A new surge in international alcohol trends, Japanese whisky has begun to dominate the spirit world. The industry found its feet only 100 years ago when a Japanese chemist spent two years studying the craft in Scotland.
Their version of aqua vitae, or water of life, Scottish whisky is the arguably the most famous in the world. Thanks to one man and his life’s work, Japan is now giving some of the oldest existing distilleries in the world a run for their money.
Born in the last decade of the 19th century, Masataka Taketsuru grew up in a family who brewed sake and had been in the trade since 1733.
His father was a successful chemical engineer and businessman, setting a successful example for the son. Just shy of his 25th birthday, Taketsuru travelled across the globe to Scotland to study organic chemistry at the University of Glasgow. He remains one of their most famed alumni to this day.
Following his studies, Taketsuru had apprenticeships at the Longmorn distillery in Strathspey, the Bo’ness distillery in the Lowlands, and the Hazelburn (later the famous Springbank) distillery on Kintyre, filling two notebooks with notes on every detail of the process. These notebooks would go on to be the first official guide for whisky production in Japan.
Upon his return to his homeland, Taketsuru helped to develop Kotobukiya, now known as Suntory distillery. Later in 1934, he founded his own company, choosing the island of Hokkaido in northern Japan as a perfect location because of its similarities to the cool Scottish climate. Originally the Dai Nippon Kaja K.K. distillery, it is now known across the globe as Nikka.
Though the existence of the beverage was known to the country before, according to the company’s website, Taketsuru was the “first Japanese ever to master how to make whiskey.”
In 1940 Nikka produced its first batch: the first commercially produced whisky in Japan.
From that point on, whisky production in Japan found its feet and began to develop quickly. Taketsuru’s legacy outreached the spirit world, though, in the form of a television drama.
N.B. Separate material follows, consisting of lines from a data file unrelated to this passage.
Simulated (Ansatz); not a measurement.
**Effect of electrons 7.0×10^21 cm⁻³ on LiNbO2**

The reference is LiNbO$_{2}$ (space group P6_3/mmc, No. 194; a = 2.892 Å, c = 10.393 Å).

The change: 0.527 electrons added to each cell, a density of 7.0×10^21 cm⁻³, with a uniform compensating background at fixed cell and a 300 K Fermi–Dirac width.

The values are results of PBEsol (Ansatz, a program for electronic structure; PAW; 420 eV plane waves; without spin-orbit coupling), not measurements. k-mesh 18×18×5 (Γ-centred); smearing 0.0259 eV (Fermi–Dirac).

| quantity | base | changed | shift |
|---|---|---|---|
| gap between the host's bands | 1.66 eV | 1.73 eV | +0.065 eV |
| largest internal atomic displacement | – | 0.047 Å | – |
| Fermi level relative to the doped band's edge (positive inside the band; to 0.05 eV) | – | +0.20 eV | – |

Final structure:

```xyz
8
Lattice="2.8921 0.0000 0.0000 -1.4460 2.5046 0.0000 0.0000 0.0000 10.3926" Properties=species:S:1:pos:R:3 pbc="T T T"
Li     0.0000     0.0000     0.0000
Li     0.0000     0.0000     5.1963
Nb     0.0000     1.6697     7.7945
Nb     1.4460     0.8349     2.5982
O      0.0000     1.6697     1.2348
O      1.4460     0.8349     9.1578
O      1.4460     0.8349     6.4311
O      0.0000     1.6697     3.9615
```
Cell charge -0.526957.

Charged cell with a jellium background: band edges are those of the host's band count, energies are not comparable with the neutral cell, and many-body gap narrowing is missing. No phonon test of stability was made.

NHK, which translates to the Japan Broadcasting Corporation, is Japan’s equivalent to PBS or the BBC. In 2014, it premiered a daily drama called Massan which chronicled the chemist’s life through the the characters Masaharu Kameyama and his wife Ellie, based on Taketsuru’s real life Scottish bride Rita Cowan.
The show ran for two years and gained the attention of the Association of Foreign Wives of Japanese (AFWJ) who supported a lead role on NHK being played by a western actor, a first for the corporation.
The show, though fictionalized, brought attention to concerns of the AFWJ that foreign representation in Japan has not progressed much further since Taketsuru’s lifetime.
Married in Scotland, the couple faced opposition from the bride’s family, a sentiment that was mirrored by the groom’s upon the newlywed’s arrival in Japan.
Members of the AFWJ echo similar experiences in modern times, lending to proof of how monumental Taketsuru’s success in blending two cultures is to foreign cultural history in Japan.
His contribution to the chemical sciences is undoubtable, and his contribution to social sciences understated. Despite such challenges, Taketsuru’s time overseas and adaptation of a foreign culture allowed him to become a singular figure in the modern history of Japan.
To commemorate his father, Masataka Taketsuru’s son created the “Taketsuru Prize” in 2002. Awarded annually, the prize is given to the most promising student in the MSci course in the Chemistry Department at the University of Glasgow.
Today, Japan is home to over a dozen distilleries. Nikka itself has two distilleries, in Yoichi and Miyagikyo, which produce 8 different whiskeys, ranging among single malt, pure malt, and infused, as well as a gin and a vodka.